The "make this media bootable" option is available only for removable media like USB flash drives (not USB disks) and DVDs/CDs.

You don't need to have this available to be able to restore your disk in case of total failure.

You just need to do a full disk and partition backup to your networked disk. Make sure you select all partitions of the disk you want to back up. Enter the full UNC path (\\server\shared\...) instead of a mapped network drive to avoid known authentication issues (unless your share is a windows computer share and you have the same username and password on both the share and the computer you need to backup).

Then create a bootable media CD. Boot on this CD, lauch Acronis from that CD and verify you can access your backup on the share and start the recovery wizard. At the last step, just don't proceed with recovery!

After posting this, I opened a chat window with a tech support representative, Puneet Vijayvergi. After talking over the issue, he informed me that the only way to make a network destination into a bootable disk would be to format it in FAT32. That seems rather odd to me, since 99% of hard drives these days come preformatted as NTFS, and furthermore, FAT32's size limitation of 32GB means that it would be unable to back up any decent modern hard drive (heck, it's hard to even FIND hard drives below 32GB anymore!). Creating a backup solution that doesn't work for 90% of their customer base strikes me as bizarre.

Pat, thanks for the quick reply!

Is there a way to do that without having to work with CDs or DVDs? Also, I haven't gone through the full cycle of backup-boot-recover yet, but it strikes me as odd that you advise me to avoid recovering at the end of the recovery wizard. Why would I want to cancel the recovery process?
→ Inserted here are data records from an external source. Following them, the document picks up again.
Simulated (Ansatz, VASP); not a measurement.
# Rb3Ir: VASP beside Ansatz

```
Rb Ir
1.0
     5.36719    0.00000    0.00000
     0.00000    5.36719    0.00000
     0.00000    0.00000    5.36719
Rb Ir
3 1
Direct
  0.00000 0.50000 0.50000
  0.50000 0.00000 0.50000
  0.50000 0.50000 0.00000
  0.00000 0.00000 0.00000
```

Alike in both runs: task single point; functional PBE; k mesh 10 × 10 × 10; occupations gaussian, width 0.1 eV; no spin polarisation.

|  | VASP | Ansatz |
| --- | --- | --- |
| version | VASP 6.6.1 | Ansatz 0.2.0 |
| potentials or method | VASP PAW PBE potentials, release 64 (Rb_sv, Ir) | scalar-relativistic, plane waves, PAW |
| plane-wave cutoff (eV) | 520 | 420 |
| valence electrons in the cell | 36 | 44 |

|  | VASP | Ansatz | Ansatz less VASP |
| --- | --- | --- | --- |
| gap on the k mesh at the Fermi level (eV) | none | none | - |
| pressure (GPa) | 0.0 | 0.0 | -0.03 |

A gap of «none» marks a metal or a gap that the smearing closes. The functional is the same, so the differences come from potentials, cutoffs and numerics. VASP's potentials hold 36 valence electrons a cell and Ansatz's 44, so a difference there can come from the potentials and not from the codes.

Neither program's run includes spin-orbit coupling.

Sure! The idea is to *test* whether you actually can recover. If you have the chance of having a spare disk you can do a full test recovery, even better. But booting on the CD, verifying that you can access your backup on the network, that you can see the disks you want to restore to, that you get comfortable with the change in drive letters that might be confusing at first, and validating the archive from the restore is already a big confidence boost that you can do a recovery if the actual need presents itself.

I am suprised about the network destination formatted in FAT32. I would guess there is some confusion and that he meant a local disk formatted in FAT32...

Also just to be clear: the destination of your backup doesn't need to be bootable. Your backup is just a TIB file you can store anywhere (as long as you can access it with the recovery CD...). You can use the recovery CD to boot. Of course, there might be some convenience in having the boot thing and the TIB thing on the same drive, but this is not necessary.

FAT32's size limitation of 32GB means that it would be unable to back up any decent modern hard drive

It's Windows that doesn't allow to format new partition larger than 32 Gb as FAT32, it can use it if it's already formatted.
Then, there is no way to make the network destination bootable at all - you have to have it connected locally so that it can be accessed on sector level to write bootable components on it, when on the network you only can write and read only on file level.